Parallel ping problems python puzzler

A

amaccormack

I wrote a quick script to check the "up-ness" of a list of machines,
and timeout after 1 second. However, with a lot of timeouts, the
script takes a logn time, so I thought to parallelise it. However, as
soon as I do, the pings that do not get a response never return, so
their threads block forever and the program hangs. Environment is:
Python 2.3.3 (#1, Jan 5 2005, 15:24:27) [GCC 3.3.3 (SuSE Linux)] on
linux2 (running on SLES9)


pinglist=[]
class testit(Thread):
def __init__ (self,ip):
Thread.__init__(self)
self.ip = ip
self.status = -1
def run(self):
# -w 1 option to ping makes it timeout after 1 second
pingcmd="/bin/ping -c 2 -q -i 0.3 -w 1 %s >/dev/null" % ip
self.status = os.system(pingcmd)

def serping(ip):
pingcmd="/bin/ping -c 2 -q -i 0.3 -w 1 %s >/dev/null" % ip
os.system(pingcmd)

for machname in machlist:
#serping(machname) # this works in serial, and works
current = testit(machname) # this works in parallel, and
doesn't work
pinglist.append(current)
current.start()

# Wait for all pings to pong
for pingle in pinglist:
pingle.join()


Anyone got an idea what's going on? Is it the way that the ping
timeout works in SuSE is not thread-safe?
 
M

Miki

Hello,
def run(self):
# -w 1 option to ping makes it timeout after 1 second
pingcmd="/bin/ping -c 2 -q -i 0.3 -w 1 %s >/dev/null" % ip
Not sure, but "ip" should be "self.ip", this might cause the problem.


HTH,
 
A

amaccormack

Hello,


Not sure, but "ip" should be "self.ip", this might cause theproblem.
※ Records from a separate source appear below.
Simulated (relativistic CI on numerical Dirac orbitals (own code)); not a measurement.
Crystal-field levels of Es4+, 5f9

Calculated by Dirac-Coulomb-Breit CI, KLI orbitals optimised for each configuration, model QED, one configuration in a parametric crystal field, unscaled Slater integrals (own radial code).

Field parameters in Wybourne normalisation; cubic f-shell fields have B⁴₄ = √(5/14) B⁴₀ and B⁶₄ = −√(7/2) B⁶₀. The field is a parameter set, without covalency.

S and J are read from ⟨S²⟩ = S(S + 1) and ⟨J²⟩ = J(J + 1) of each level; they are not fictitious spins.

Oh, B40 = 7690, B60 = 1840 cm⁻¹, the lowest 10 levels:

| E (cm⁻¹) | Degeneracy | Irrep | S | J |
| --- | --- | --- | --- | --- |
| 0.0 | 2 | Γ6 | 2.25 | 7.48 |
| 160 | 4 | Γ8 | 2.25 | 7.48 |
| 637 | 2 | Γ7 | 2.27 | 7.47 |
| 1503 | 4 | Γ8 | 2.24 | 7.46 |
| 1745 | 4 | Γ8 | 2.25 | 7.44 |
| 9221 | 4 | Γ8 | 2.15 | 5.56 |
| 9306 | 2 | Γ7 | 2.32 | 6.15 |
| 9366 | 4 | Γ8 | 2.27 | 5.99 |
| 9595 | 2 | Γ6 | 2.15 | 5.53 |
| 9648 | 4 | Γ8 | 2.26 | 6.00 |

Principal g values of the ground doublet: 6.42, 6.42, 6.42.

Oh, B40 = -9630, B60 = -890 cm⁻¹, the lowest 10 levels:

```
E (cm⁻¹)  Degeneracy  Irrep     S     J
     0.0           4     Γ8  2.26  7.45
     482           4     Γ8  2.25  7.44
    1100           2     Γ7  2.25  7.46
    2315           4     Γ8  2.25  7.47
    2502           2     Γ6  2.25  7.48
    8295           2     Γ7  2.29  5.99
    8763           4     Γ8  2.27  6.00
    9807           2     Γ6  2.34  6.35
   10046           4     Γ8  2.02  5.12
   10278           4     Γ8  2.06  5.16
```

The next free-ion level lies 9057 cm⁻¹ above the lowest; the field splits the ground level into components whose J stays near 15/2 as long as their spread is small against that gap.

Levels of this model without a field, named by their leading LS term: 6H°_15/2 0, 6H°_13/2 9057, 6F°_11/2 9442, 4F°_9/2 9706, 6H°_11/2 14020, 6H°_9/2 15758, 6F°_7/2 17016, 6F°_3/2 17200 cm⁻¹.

Sorry, that was my bad cutting-and-pasting to make a shorter example,
it IS self.ip in the real code. The REAL code works fine parallel or
serial as long as everything responds to the ping, but as soon as any
devices do not respond, it hangs in the threaded version.
 
M

Matimus

I wouldn't use threads for system calls. Checkout the subprocess
module instead. You can run multiple pipes at the same time
(subprocess.Popen). The python documentation for subprocess is pretty
good. There are a few examples. Actually, you don't even _need_ the
subprocess module, you can use os.popen for similar functionality.